A Quick Cynical Glance At Events Around The World. In No Particular Order
November 23, 2009
Dan Majestic and Adam Lovejoy write: Few people are holding their breath as the long awaited Chilcot inquiry into the war in Iraq opens this week in Britain. To expect that it would give answers to any of the serious questions about Britain’s involvement in the illegal war would be too much to ask, considering that the current Labour government would be the last to want to get to the bottom of things. Not to mention that Sir John Chilcot, presiding, served on the 2004 Lord Butler inquiry that had failed to find anything unusual in the then Prime Minister Tony Blair’s closest advisors ‘sexing up’ the documents that were later used to convinced the nation to go to war. Still, word is that Mr Blair has been losing sleep recently, having missed out on a chance to get that so much needed immunity from prosecution by failing to clinch the prized job of EU President.

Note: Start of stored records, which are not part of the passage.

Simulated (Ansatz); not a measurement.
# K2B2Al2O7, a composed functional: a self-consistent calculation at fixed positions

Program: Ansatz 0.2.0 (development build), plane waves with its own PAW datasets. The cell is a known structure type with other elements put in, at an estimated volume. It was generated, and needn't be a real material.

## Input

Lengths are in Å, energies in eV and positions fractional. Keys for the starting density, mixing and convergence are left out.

Which brings us, rather neatly, to that grandissimo occasion, the appointment last week of Belgian Prime Minister, Herman ‘whatshisname’ van Rompuy as President of the European Council and the lovely Baroness Ashton as his foreign policy sidekick. As it has now transpired, the Great Stitch Up, as it is dubbed, was masterminded by French President Nicolas Sarkozy, German Chancellor Angela Merkel, Britain’s very own Prime Minister Gordon Brown and Swedish Prime Minister Fredrik Reinfeldt, the current President of the EU. Not forgetting that sly fox, Jose Manuel Barroso, President of the European Commission. The rest of the gang, as it turns out, simply rubberstamped the highly unusual choice of candidates that seem to suit mostly the people above mentioned. Both Herman ‘whatshisname’ van Rompuy and Lady Ashton are saying that they are eager to tuck into their new jobs as soon and possible, and do whatever it is they’ll be told to do by the gang of three – Sarkozy-Merkel-Barroso – as Brown is seen as on his way out while incoming David Cameron is not trusted.
As President Barack Obama’s highly uneventful Asian tour becomem history, most people are still wondering what was it exactly that he has achieved during the ten day extravaganza, apart from demanding that the junta in Burma releases that brave if slightly delusional woman, Sun Suu Kyi, from house arrest. The Chinese part of the tour was especially unexciting, revealing that the Obama Administration has already accepted that China has become the most powerful nation in the world and it makes no sense, as one US official said, to ‘piss off the big boys’. The most memorable moment of the whole tour was that bow that Mr Obama made when greeting the Japanese Emperor, and it is now expected that he would be doing the same in December in Norway, when receiving his well earned Nobel Peace Prize for all the great things he will do in the future.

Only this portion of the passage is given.